🚀 Scikit-TALENT 🚀 is a scikit-compatible wrapper that enables the use of state-of-the-art deep learning models for tabular data with minimal effort and no learning curve.
- Seamlessly integrates with scikit-learn
- Supports deep learning-based classifiers for tabular data
- Enables quick experimentation with modern deep learning models
- Built-in hyperparameter tuning using Optuna
import numpy as np
import openml
from sklearn.metrics import balanced_accuracy_score
from sklearn.model_selection import train_test_split
from scikit_talent.talent_classifier import DeepClassifier
# Define the deep learning model type
model = "modernNCA"
e = DeepClassifier(model_type=model)
# Load dataset from OpenML
dataset = openml.datasets.get_dataset(3, download_data=True)
X, y, categorical_indicator, _ = dataset.get_data(
target=dataset.default_target_attribute, dataset_format="dataframe"
)
X, y = np.array(X), np.array(y)
# Split dataset
dataset_size = 100 # Define training size
X_train_pre, X_test, y_train_pre, y_test = train_test_split(
X, y, train_size=dataset_size, random_state=0, shuffle=True, stratify=y
)
# Train and evaluate the model
e.fit(X_train_pre, y_train_pre, categorical_indicator)
predictions = e.predict(X_test)
score = balanced_accuracy_score(y_test, predictions)
print(f"{model}: Balanced Accuracy Score = {score}")

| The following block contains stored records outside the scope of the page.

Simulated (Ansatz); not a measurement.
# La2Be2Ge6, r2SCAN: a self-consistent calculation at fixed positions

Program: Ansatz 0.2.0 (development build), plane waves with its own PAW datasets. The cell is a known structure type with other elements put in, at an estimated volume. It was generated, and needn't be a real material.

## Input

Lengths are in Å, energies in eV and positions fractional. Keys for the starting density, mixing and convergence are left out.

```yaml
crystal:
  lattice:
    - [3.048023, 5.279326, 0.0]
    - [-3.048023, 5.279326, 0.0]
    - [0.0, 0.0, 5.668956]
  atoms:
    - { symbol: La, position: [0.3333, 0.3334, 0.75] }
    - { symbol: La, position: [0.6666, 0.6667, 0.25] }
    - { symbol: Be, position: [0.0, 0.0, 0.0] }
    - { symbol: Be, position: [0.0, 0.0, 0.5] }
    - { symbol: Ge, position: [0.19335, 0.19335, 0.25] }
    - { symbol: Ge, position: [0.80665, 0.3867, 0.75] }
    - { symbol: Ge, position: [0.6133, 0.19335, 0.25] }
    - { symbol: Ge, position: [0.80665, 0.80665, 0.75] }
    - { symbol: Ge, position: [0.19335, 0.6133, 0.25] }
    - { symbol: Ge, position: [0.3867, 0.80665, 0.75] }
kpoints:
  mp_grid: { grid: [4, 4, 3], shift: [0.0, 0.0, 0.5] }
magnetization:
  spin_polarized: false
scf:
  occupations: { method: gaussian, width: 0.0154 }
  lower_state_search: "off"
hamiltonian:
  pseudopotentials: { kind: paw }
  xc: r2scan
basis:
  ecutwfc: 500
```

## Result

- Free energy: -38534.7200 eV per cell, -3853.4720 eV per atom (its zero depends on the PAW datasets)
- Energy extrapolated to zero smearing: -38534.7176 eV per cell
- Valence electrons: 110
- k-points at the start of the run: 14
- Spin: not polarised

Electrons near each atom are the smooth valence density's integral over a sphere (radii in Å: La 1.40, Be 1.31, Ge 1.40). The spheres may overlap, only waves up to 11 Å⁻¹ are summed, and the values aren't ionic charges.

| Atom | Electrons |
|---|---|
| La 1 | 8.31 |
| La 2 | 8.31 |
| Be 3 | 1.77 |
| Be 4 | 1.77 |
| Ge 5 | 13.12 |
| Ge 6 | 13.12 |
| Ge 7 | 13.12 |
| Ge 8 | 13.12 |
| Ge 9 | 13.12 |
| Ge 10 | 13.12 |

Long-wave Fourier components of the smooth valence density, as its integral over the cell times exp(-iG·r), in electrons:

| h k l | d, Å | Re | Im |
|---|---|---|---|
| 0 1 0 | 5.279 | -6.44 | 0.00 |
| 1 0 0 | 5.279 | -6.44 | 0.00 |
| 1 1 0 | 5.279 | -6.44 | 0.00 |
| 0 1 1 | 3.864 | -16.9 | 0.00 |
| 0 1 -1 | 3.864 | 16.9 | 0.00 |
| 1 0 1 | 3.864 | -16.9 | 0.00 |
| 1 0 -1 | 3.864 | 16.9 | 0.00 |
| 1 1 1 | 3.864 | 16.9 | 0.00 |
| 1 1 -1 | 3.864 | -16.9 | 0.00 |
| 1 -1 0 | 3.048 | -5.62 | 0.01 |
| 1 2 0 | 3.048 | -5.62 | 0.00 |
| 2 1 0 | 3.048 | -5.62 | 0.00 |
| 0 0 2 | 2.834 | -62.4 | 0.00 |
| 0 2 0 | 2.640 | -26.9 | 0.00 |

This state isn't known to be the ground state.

Hyperparameter tuning is supported via Optuna, allowing automatic optimization of model parameters.
Example usage (refer to optuna_demo.py
for details):
tune_hyper_parameters(
model, # Model instance
opt_space, # Hyperparameter search space
x_train_sub, # Training subset
y_train_sub, # Training labels
x_val, # Validation subset
y_val, # Validation labels
categorical_indicator, # Categorical feature indicators
)